The Company accounts for financial instruments under Financial Accounting Standards Board (“FASB”) Accounting Standards Codification (“ASC”) 820, Fair Value Measurements. This statement defines fair value, establishes a framework for measuring fair value in generally accepted accounting principles, and expands disclosures about fair value measurements. To increase consistency and comparability in fair value measurements, ASC 820 establishes a fair value hierarchy that prioritizes the inputs to valuation techniques used to measure fair value into three levels as follows:

Level 1 — quoted prices (unadjusted) in active markets for identical assets or liabilities;

Level 2 — observable inputs other than Level 1, quoted prices for similar assets or liabilities in active markets, quoted prices for identical or similar assets and liabilities in markets that are not active, and model-derived prices whose inputs are observable or whose significant value drivers are observable; and

Level 3 — assets and liabilities whose significant value drivers are unobservable.

The Company applies fair value accounting for all assets and liabilities that are recognized or disclosed at fair value in the financial statements. The carrying amounts reported in the financial statements for cash, accounts payables and accrued liabilities approximate their fair value due to their short-term nature.


Basic and Diluted Net Loss Per Share

Basic net loss per common share is computed by dividing net loss by the weighted-average number of common shares outstanding during each period. Diluted net loss per share of common shares includes the effect, if any, from the potential exercise or conversion of securities, such as convertible debt, share options and warrants, which would result in the issuance of incremental shares of common shares. For diluted net loss per share, the weighted-average number of common shares is the same for basic net loss per share due to the fact that when a net loss exists, dilutive securities are not included in the calculation as the impact is anti-dilutive. For all periods presented, basic and diluted net loss per share are the same, as any additional share equivalents would be anti-dilutive.

As of June 30, 2024 and December 31, 2023, the Company convertible promissory note – related party was convertible into 354,031 and 149,954 shares of common stock respectively.

F- 52

Recent Accounting Standards

On November 27, 2023, the FASB issued ASU 2023-07, “Segment Reporting (Topic 280): Improvements to Reportable Segment Disclosures,” which requires incremental disclosures related to an entity’s reportable segments, effective for annual periods beginning after December 15, 2023. The Company plans to adopt ASU 2023-07 on December 31, 2024.

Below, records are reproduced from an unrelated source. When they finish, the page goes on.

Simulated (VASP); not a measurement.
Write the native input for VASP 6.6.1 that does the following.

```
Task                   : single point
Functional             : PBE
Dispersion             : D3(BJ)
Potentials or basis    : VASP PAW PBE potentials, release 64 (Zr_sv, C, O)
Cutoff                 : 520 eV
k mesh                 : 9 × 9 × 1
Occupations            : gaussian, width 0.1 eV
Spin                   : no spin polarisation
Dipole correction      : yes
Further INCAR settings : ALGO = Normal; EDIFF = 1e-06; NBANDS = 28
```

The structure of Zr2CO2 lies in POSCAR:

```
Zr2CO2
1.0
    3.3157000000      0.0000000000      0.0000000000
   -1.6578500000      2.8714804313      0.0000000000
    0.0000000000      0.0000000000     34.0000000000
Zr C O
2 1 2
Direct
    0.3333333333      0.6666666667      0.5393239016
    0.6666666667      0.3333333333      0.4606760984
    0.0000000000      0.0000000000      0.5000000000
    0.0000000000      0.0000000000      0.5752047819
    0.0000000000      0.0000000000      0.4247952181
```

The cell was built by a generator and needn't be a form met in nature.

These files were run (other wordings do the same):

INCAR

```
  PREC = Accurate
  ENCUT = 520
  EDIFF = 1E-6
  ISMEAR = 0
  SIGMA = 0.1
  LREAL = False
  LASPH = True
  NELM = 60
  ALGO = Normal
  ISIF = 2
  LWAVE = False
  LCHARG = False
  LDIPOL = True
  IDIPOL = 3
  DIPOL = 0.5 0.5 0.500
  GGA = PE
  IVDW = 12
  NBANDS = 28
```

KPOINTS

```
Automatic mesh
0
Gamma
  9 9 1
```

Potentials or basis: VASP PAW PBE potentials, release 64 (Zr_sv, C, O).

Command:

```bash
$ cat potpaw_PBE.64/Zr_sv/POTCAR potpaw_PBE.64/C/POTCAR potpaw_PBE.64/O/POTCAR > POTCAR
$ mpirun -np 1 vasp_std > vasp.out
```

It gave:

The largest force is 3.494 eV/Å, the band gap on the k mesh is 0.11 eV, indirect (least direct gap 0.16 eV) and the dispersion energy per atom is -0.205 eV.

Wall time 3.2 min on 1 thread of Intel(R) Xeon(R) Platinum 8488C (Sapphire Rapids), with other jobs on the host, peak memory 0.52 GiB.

The FASB and other entities issued new or modifications to, or interpretations of, existing accounting guidance during 2024. Management has carefully considered the new pronouncements that altered generally accepted accounting principles and does not believe that any other new or modified principles will have a material impact on the Company’s reported financial position or operations in the near term.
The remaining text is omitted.